The recent High Court judgment Titan Europe 2006-3 Plc v Colliers International UK Plc  EWHC 3106 (Comm) regarding commercial mortgage-backed securities (CMBS) reflects judicial dislike of legal lacunas that let professionals perform sub-standard services without the risk of paying out damages in negligence. It is a ruling of significance to the finance industry that could give some individuals who lost out when the recession revealed that their investments were worth less than they had been told a way of recovering their money.
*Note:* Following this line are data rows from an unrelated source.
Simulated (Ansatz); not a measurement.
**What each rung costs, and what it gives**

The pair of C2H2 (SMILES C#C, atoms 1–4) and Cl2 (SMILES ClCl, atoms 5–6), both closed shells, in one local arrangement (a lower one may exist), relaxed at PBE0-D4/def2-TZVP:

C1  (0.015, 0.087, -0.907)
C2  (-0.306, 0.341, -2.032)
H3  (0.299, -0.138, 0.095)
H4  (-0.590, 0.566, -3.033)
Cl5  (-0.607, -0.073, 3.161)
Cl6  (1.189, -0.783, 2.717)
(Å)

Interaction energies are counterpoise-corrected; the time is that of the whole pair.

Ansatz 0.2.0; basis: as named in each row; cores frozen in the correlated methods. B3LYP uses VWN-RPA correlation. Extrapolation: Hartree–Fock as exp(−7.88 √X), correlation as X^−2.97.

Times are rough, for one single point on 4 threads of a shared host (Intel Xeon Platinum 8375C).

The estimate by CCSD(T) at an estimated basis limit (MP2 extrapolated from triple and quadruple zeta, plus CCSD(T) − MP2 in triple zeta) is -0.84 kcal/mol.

Those who invest in CMBS products are generally too far removed from the valuers of the properties against which the mortgages founding the financial instruments are secured to argue that they relied on those valuations when purchasing the securities. Moreover, due to the complexity of the products, it is difficult to quantify the losses caused by the negligent valuation rather than other extraneous and irrecoverable factors. Investors also tend to have no recourse against the company from whom they bought the CMBS notes if their investment fails because a property underlying it was negligently overvalued, assuming the company in question took reasonable steps in obtaining valuation reports. In such a scenario, a CMBS investor would therefore struggle to recover money lost through a surveyor’s negligence. However, Mr Justice Blair, in Titan, has established a new and potentially valuable route for these disappointed investors.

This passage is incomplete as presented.